Arnold Schönberg, the 20th-century modernist composer par excellence, began to arrange Das Lied von der Erde for chamber orchestra in 1920, reducing the orchestral forces to string and wind quintets, and calling for the addition of piano, harmonium, and celesta to augment the harmonic texture. Schönberg never finished the task but his version was completed in 1983 by Rainer Riehn. While the resulting work has enjoyed a limited concert life, many have found it less than totally satisfactory, since it was planned for the concerts of the Society for Private Musical Performances and was restricted to a prescribed range of instrumentation.

Cortese was able to pay more attention to preserving Mahler’s tone colors than Schönberg. and his arrangements are also unique in that he took the Complete Critical Edition of Mahler as his starting point. He harmonized both page breaks and rehearsal numbers to make each of his instrumentally reduced versions directly comparable with the Critical Edition, so that the piano reduction of the Complete Critical Edition is equally compatible with both of these versions.

It is safe to say that maestro Glenn Cortese, who is himself a composer, knows Mahler’s original score for Das Lied von der Erde as well as anyone on the planet, so when the Hong Kong-based entrepreneur and musical philanthropist Daniel Ng Yat-chiu wanted to commission a new chamber version of the work, he turned to Cortese, who ended up making two separate versions, one for chamber orchestra and the other for chamber ensemble (20 players). Both of these versions have been published by Universal Edition, the venerable Viennese musical publishing house that also publishes the complete critical edition of the works of Mahler. For his Fredonia performance, Cortese is introducing yet another scrupulously edited and arranged version of Mahler’s original score, this time for ten instrumentalists.

Cortese is grateful for the generous support of Daniel Ng Yat-chiu and he says that he lost a true friend as well as a patron, when Ng Yat-chiu died this past August. Cortese was introduced to Ng Yat-chiu in 1998 by the wealthy American financier and amateur musician Gilbert Kaplan, who has made something of a cottage industry of conducting and recording just one work, Mahler’s Resurrection Symphony.

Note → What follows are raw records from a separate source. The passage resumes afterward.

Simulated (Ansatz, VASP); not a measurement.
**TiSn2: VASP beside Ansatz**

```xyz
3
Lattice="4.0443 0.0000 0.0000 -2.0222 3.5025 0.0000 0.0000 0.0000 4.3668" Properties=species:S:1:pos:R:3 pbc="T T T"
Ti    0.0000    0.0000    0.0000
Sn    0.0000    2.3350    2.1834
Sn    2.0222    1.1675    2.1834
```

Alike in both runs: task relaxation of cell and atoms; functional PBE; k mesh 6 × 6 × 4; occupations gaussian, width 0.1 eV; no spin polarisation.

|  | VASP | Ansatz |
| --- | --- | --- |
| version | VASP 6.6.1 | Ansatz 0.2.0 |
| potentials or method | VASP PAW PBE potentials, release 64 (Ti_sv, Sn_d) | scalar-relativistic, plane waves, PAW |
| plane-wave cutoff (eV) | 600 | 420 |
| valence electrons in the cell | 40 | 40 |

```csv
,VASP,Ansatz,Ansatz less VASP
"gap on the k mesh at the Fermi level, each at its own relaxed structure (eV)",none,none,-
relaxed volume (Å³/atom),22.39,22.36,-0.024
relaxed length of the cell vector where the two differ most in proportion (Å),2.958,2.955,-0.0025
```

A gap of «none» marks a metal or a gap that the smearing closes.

Ng Yat-chiu, who received a PhD in chemical engineering from the University of Illinois, later went on to establish the first Hong Kong franchise of a popular American fast food restaurant, the start of a financial venture that ultimately made him a very wealthy man. He was the director of the Hong Kong based Octavian Society, which carries out archival, editing, and scholarly work on the music manuscripts of Richard Strauss and the music library of the German pianist Paul Wittgenstein. He was also actively involved in a new translation of what he considered to be the severely mistranslated Chinese poems used by Mahler in the final “Der Abschied” movement of Das Lied von der Erde. His version is sung in Cantonese, as it most closely resembles the lost eighth-century Middle Chinese dialect in which the original texts were written, and it has been recorded by the Singapore Symphony Orchestra.